Iran protest over Rushdie Frankfurt invite
October 6, 2015Iran's Deputy Culture Minister Abbas Salehi told the ISNA news agency that Tehran was opposed to Rushdie's planned presence at the fair next week, and would try to persuade other Muslim countries to join it in protesting to the organizers.
"When we learned of the presence of Salman Rushdie at the book fair in Frankfurt, we sent a letter of protest and called on other Muslim countries to do the same," Salehi was quoted as saying on Monday, adding: "We will seriously consider not participating."

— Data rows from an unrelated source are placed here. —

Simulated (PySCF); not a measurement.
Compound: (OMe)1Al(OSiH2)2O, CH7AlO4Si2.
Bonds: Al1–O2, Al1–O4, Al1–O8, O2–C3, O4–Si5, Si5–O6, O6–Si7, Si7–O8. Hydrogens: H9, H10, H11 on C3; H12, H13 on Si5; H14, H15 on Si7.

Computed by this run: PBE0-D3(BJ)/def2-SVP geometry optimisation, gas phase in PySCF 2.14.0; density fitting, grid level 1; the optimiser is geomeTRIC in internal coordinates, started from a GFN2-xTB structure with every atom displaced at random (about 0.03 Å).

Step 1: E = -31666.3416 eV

A spokeswoman for the book fair declined to confirm to DW the receipt of such a letter.
'Religious' death warrant
The founder of the Islamic republic, Ayatollah Ruhollah Khomenei, issued the fatwa, or religious edict, against Rushdie in 1989. This followed allegations from many in the Muslim world that Rushdie had irreverently portrayed the Prophet Muhammad in his 1988 novel, "The Satanic Verses".
The fatwa, which offered money for Rushdie's murder as an apostate, was confirmed in 2005 as being still in force by Khomeini's successor, supreme leader Ayatollah Ali Khamenei.
The fatwa forced Rushdie, a British citizen now living in the United States, to go into hiding for several years. The British government placed the writer under police protection.
In recent years, he has appeared at many public events, but is known to sometimes cancel his attendance at short notice.
"The point is that it really has been over a long time," Rushdie said in a recent TV interview with WGBH News. "Every so often, somebody shakes a fist in my direction, but it hasn't been 'a thing' for like 16 years now."
"What happened to me then felt like an isolated, weird, bizarre event without a context for it, and now I think it's happening to all of us," Rushdie, who has spoken at length about the attacks on Charlie Hebdo, also said.
The Frankfurt Book Fair, one of the biggest book festivals in the world, will take place in Germany from October 14-18.
Rushdie had welcomed the recent nuclear deal between the international community and Iran, saying it seemed to him that "peace is better than war."